The count replied that “we at the foreign office have to work through the ministry of war, and there is the delay.” I answered that I could only know the Imperial Royal Government in the premises as it was represented at the foreign office, and that I believed the war department did not make treaties. I was reassured that no effort would be spared to hasten a satisfactory conclusion of the question. But no result [Page 7] having yet been announced, I addressed a third note on the subject to Count Szögyényi, dated December 16, copy of which is inclosed, urging that answer be made to my request, and setting forth reasons which it seemed to me should have prevailing weight. Still no decision came, and on December 23 I again called upon Count Szögyényi, and immediately on meeting him he exclaimed: “This case of Feinknopf’s has given me more trouble than any affair I have had to deal with at the foreign office.” He said with emphasis that the ministry of foreign affairs agreed with me as to facts and conclusions, and that Feinknopf could not be held to serve in the Imperial Royal army, but it had been assumed elsewhere that there was not sufficient evidence to warrant his discharge. He then requested me to furnish him with Feinknopf’s naturalization certificate, which had been previously examined by both Baron Pasetti and himself and returned to me, saying he feared it had been their mistake not to have taken this certificate for the information of the ministry of war in the beginning. I handed him the paper, remarking that while recognizing his excellent intentions in dealing with the subject under consideration, I must respectfully insist upon an answer to my request in behalf of Feinknopf.

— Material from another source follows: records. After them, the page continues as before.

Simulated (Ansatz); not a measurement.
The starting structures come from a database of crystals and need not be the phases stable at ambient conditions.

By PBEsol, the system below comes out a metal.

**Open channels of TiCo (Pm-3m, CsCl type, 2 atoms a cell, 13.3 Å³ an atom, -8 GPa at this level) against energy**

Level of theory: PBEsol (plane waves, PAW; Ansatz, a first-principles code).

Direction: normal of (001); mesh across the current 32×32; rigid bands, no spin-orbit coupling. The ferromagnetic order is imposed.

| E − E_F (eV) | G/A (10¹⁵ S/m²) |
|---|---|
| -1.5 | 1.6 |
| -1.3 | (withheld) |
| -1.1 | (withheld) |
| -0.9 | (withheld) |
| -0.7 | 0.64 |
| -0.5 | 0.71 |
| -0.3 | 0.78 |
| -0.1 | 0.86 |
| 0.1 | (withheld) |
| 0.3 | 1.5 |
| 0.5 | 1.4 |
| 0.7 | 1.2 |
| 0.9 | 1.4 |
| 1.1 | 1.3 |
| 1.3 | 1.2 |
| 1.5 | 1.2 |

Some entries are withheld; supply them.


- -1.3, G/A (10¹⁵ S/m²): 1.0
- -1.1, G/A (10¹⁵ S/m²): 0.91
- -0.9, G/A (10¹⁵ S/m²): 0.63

His excellency declared there could not be much longer delay. December 28 I received a note from Count Szögyényi (translation of which is inclosed), stating that delay was caused by objections of the Imperial Royal commander of the respective army corps, and that Feinknopf’s naturalization certificate (which had been presented by me at foreign office for information and use, if required, October 28, and on several subsequent occasions, and always returned after observation until December 23, when Count Szögyényi retained it, as mentioned above) would likely be the means of bringing the whole affair “to a speedy and favorable decision.” Delay still continued, however, and on 8th January, in interview at foreign office, I again earnestly pressed Count Szögyényi for quick decision, saying that such delay seemed unjustifiable. He replied that “we at the foreign office are doing all we can to hasten the decision.” Receiving intelligence from Krakau January 10, that Feinknopf had been arrested, placed in the barracks, and impressed into service as a common soldier, I addressed a note, January 10, to Count Szögyényi, copy of which is inclosed, strongly protesting in behalf of my Government against this proceeding, and requesting that Feinknopf be promptly relieved from his practical imprisonment.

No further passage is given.